TDSB eases U.S. travel ban for students at competitions
Students at the Toronto District School Board who’ve had their hearts set on competing in academic and athletic events south of the border will now be able to go.
Trustees voted Wednesday night to ease rules put in place last March that prevented students and staff from travelling to the United States this year. Effective immediately, students are permitted to attend competitions there.
The decision was in response to an outcry from youth involved in entrepreneurial clubs, athletics and robotics teams, who argued the restrictions unfairly robbed them of opportunities that could affect their futures, including post-secondary applications and jobs.
But some students, such as Josephine Winsor, 16, are uncertain about whether the loosening of the travel rules comes in time. The Grade 11 student at Monarch Park Collegiate was one of several hundred Toronto students to compete last year at a California conference hosted by DECA Inc., an international association of high school and college students pursuing business, marketing and entrepreneurship.
The DECA Ontario competition, which determines who qualifies for the Atlanta conference this April, is already underway in Toronto, and those who make the cut must decide on the spot whether they can go or they’ll lose their place. But Winsor said despite the Wednesday decision, students who have worked for months toward their goal are unclear whether the necessary paperwork, approvals and fundraising can be put in place in time for those who qualify.
It adds anxiety and stress at a time they are trying to focus on performing, she said, adding “it didn’t have to happen this way.”
The TDSB’s decision to halt school trips last year came in response to controversial travel restrictions proposed by U.S. President Donald Trump affecting citizens of certain Muslim-majority countries. That move provoked fears at the board that some students on school trips might be turned away at the border.
Under the loosened restrictions, a TDSB trip will still be called off for the whole group and everyone will return home if any student or staff member is refused entry to the U.S.
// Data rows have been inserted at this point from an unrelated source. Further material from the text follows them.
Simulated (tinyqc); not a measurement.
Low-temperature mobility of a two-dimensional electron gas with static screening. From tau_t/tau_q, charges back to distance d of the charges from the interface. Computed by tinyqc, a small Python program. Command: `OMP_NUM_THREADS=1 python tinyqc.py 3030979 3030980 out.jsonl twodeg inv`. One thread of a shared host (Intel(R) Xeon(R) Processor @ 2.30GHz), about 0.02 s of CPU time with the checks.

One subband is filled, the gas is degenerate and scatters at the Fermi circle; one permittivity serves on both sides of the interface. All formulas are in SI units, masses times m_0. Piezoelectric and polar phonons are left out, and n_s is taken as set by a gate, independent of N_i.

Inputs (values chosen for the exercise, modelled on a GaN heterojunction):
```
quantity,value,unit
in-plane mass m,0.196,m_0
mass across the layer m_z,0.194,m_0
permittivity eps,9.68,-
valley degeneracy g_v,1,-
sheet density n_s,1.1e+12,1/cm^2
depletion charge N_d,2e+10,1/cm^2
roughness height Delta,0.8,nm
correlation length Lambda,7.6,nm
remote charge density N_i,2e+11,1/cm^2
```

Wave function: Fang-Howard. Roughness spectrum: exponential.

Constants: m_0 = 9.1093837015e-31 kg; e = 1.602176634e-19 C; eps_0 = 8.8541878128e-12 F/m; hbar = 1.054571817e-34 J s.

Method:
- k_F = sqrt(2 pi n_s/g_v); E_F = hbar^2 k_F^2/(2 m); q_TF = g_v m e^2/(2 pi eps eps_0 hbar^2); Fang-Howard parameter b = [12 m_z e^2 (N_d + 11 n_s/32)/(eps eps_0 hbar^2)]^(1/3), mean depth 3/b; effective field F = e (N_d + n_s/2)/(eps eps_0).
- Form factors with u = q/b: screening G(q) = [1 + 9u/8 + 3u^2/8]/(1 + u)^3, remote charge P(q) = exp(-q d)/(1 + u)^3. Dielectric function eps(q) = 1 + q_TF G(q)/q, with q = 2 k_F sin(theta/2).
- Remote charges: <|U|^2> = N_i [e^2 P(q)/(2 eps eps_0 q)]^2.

The changes were approved after trustee Alexander Brown moved a motion to ease travel rules in response to “the student voice.”
Brown is chair of a committee that heard presentations from groups of disappointed youth and teachers pleading to attend U.S. events.
The change is good news for a robotics team from Glen Ames Senior Public School, which can now attend a U.S. competition and showcase the automatic flusher its members invented, to help combat lead contamination of drinking water at schools.